223 Seiten, Dissertation Technische Universität Hamburg-Harburg (2014), Softcover, A5

Zusammenfassung / Abstract

Abstract The cluster-expansion method is a mathematical tool to condense the complicated many-body interaction inherent in any crystal into a few real numbers. When supplied with input derived from density functional theory calculations of sufficient accuracy, the resulting cluster-expansion models can describe energetics of different crystal structures to within a few meV. In this thesis, I exploit this concept to identify the energetically most favourable compounds (so-called ground-state structures) in various Ni-rich alloys. Using other, purely ab-initio-based techniques, the real-space geometries, elastic properties and the thermodynamic behaviour of these ground-state compounds are determined. These studies begin with the binaries Ni-Al, Ni-Ta, Ni-W and culminate in an effective Hamiltonian for the quaternary Ni-rich Al-Ni-Ta-W system. These alloys are important as building blocks of even more complex high-temperature materials and, in the case of the Al-Ni-Ta-W system, as a simplified model for the commercial CSMX-10 superalloy.

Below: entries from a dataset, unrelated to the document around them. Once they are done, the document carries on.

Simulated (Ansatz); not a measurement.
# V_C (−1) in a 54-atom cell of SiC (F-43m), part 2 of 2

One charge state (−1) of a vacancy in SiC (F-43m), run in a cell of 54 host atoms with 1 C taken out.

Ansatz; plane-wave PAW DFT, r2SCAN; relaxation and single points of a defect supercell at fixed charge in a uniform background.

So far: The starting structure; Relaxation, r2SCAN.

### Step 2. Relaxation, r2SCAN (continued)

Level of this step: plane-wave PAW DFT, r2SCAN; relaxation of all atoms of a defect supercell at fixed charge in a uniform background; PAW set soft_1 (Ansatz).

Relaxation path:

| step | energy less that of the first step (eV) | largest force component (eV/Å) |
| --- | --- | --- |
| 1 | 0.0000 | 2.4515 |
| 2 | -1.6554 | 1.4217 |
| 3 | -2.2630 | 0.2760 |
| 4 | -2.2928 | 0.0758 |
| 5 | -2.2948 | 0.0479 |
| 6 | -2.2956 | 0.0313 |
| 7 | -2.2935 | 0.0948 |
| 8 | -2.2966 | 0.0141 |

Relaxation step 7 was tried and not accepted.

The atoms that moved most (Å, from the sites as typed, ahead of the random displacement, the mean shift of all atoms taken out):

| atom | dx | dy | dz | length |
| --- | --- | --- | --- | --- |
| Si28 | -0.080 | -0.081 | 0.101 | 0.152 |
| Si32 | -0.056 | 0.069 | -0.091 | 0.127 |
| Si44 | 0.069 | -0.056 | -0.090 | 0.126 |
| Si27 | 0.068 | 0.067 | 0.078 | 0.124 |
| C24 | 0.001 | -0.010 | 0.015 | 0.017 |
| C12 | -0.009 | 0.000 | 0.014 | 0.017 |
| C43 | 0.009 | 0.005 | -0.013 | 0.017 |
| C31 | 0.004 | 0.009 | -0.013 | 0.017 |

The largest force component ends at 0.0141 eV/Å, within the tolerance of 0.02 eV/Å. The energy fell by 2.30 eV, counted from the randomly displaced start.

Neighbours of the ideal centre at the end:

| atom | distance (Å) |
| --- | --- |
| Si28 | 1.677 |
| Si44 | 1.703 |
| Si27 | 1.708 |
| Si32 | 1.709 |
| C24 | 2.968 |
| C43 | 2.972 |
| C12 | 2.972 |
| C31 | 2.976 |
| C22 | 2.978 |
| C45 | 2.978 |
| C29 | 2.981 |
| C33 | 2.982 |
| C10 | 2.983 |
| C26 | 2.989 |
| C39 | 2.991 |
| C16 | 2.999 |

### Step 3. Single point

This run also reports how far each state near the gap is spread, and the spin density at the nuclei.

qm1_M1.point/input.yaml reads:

Abstract In a separate chapter, discuss the related beta-NiAl system as well. beta-NiAl is also a high temperature material and renowned for its ability to tolerate an exceedingly high amount of point defects. I treat the alloy as a ternary system composed of nickel, aluminium and vacancies. The different configurations reported in earlier works by Lerch et al. are used to predict the elastic properties as a function of both composition and configuration.

Abstract Finally, I attempt to raise awareness that such configurationally sensitive methods are crucial to make quantitative predictions for complex materials. This will be a theme throughout the work, but will become most evident in the last chapter, where I discuss the effect of local-order on the elastic properties of different alloys.